ADB: Bangladesh economy to defy weak global prospects, Brexit

Dhaka Tribune Business Desk

Despite weak global prospects and Brexit, Bangladesh economy will remain robust driven by its garment sector, said Asian Development Bank yesterday.

In a supplement to its Asian Development Outlook 2016 report released last March, ADB now forecasts 2016 growth for the developing economies at 5.6%, below its previous projection of 5.7%.

For 2017, the growth is seen unchanged at 5.7%.

“Although the Brexit vote has affected developing Asia’s currency and stock markets, its impact on the real economy in short term is expected to be small,” said Shang-Jin Wei ADB’s Chief Economist.

“However, in the light of tepid growth prospects in major industrial economies, policy makers should remain vigilant and be prepared to respond to external shocks to ensure growth in the region.”

The latest report said growth in 2016 and 2017 led by South Asia, and India in particular, continues to expand strongly, while China is on track to meet earlier growth projections.

Meanwhile, South Asia is expected to be the fastest growing sub-region led by India, whose economy has shrugged off global headwinds and is on track to meet ADB’s March fiscal year 2016 (year to March 2017) projected growth target of 7.4% supported by brisk consumer spending and an uptick in its rural economy, it said.

In Pakistan, the report said, further improvements in energy supply, higher infrastructure investments and an improved security environment will help push up growth in 2016 and 2017 while the Bangladesh economy will remain robust on the strength of its garment sector.

In Southeast Asia, growth projections for the sub-region in 2016 and 2017 will remain unchanged at 4.5% and 4.8% with solid performances by most economies in the first half of 2016 driven by private consumption.

The exception was Vietnam where the economy came under pressure from a worsening drought that caused a contraction in the agriculture sector.

In East Asia, despite muted activity in Hong Kong, China and the Republic of Korea, growth forecasts are unchanged at 5.7% in 2016 and 5.6% in 2017 while the world’s second largest economy, China is on track to meet its projected growth of 6.5% in 2016 and 6.3% in 2017, accroding to the report.

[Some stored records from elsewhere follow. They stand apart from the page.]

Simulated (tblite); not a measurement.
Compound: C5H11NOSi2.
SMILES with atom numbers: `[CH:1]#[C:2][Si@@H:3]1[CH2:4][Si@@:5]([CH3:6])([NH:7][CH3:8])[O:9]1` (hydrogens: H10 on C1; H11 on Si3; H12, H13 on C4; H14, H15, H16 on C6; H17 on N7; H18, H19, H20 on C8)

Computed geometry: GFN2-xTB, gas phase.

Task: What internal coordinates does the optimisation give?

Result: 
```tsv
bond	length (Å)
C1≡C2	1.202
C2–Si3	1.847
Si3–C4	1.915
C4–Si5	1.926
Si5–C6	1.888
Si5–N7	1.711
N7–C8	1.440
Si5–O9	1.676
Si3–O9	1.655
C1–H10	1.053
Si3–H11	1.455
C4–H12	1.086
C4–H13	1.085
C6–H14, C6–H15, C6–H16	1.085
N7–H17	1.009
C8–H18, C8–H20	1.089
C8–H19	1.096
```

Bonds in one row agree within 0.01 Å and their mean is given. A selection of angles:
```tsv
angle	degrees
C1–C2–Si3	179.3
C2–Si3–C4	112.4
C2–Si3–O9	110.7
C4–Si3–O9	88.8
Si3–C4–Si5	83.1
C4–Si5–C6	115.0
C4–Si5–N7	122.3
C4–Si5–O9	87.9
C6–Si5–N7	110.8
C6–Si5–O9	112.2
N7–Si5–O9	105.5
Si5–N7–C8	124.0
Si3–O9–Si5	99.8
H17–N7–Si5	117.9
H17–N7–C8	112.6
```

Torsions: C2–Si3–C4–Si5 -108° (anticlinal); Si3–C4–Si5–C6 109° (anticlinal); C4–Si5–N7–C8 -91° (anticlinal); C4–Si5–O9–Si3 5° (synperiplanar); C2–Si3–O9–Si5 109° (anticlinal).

It said continued soft commodity prices and recession in the Russian Federation have further dampened the growth outlook for Central Asia, with the earlier 2016 forecast of 2.1% trimmed to 1.7%, and 2017 cut to 2.7% from 2.8%.

It added that the slump in revenues from hydrocarbon exports are affecting fiscal consolidation efforts in Azerbaijan, Kazakhstan, Turkmenistan and Uzbekistan, while lower remittance, particularly from the Russian Federation, continue to hurt domestic consumption in the sub-region.

In the Pacific, growth for 2016 is expected to moderate to 3.9% in 2016 from 7.1% in 2015, with the Fijian economy reeling from Cyclone Winston. However, there are some bright spots with stronger-than-expected tourism receipts aiding the Cook Islands and Samoa, while Vanuatu’s economy is being boosted by the roll-out of post-cyclone reconstruction work and other major infrastructure projects, it said.

The report now projects inflation for developing Asia to come in at 2.8% for 2016 and 3.0% for 2017—a 0.3 percentage point rise for each year from the previous forecasts. The rise is due largely to a recovery in oil and food prices. Oil prices rebounded from early-year lows and food prices rose nearly 9% in June 2016 from the year earlier, marking the fifth consecutive month the index has risen in value.